Drug-testing delays holding up Monmouth Park purses
Officials of Monmouth Park in New Jersey and the state’s Thoroughbred horsemen’s group will petition the state racing commission to allow the track to distribute purse money to horsemen without first receiving the results of post-race drug tests, the track’s top official said Tuesday afternoon.
Dennis Drazin, president of the company that operates Monmouth Park under a lease from the state, said that the track and horsemen reached the decision on Tuesday afternoon following a meeting to discuss options to deal with $7 million in undistributed purses due to delays in receiving drug-test results from Truesdail Laboratory in California. The Asbury Park Press first reported details of the purse delays on Monday.
Under New Jersey regulations, purses cannot be paid out until negative tests results are returned from the drug-testing lab. The lab has not returned a test result since the first day of the meet, Drazin said.
Drazin said the request to the commission would require owners and trainers to sign releases that would require purses to be returned if a post-race test reveals a positive.
Judith Nason, executive director of the New Jersey Racing Commission, did not respond to phone calls Tuesday.

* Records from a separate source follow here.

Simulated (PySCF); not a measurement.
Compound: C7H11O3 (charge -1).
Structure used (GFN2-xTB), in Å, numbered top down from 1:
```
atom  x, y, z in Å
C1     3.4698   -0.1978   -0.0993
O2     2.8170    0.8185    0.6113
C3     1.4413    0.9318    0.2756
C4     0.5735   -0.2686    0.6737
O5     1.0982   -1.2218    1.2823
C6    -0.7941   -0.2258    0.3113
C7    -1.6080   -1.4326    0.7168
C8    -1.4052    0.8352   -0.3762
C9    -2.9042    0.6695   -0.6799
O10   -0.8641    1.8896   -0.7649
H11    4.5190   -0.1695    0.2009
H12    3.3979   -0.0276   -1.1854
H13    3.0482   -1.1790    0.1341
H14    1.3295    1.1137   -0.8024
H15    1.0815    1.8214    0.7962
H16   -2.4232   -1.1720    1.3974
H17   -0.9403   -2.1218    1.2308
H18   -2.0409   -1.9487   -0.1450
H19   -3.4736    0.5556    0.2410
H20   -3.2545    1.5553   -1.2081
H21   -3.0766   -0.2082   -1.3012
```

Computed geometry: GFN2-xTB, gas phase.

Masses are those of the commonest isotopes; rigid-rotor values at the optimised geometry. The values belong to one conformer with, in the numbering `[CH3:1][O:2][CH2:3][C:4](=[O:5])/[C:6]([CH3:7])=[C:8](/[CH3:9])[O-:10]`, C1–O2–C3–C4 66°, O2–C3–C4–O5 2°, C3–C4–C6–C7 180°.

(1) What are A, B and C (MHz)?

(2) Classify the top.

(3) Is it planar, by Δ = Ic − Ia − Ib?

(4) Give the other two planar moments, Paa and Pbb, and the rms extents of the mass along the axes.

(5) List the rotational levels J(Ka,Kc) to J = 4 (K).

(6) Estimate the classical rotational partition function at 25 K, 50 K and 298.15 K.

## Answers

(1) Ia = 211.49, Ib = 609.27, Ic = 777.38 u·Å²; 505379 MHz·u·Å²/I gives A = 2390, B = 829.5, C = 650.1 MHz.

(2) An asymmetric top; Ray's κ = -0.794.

Drazin also said that the horsemen’s group voted to give him the authority to “pursue” legal action against Truesdail, but that the priority for Monmouth would be the petition to the racing commission.
According to Drazin, the state requires every winner to be tested, plus horses selected by the stewards and at random. The horses that earned purses but were not tested have been paid, Drazin said, for a total of $3 million out of the $10 million that the track owes to horsemen.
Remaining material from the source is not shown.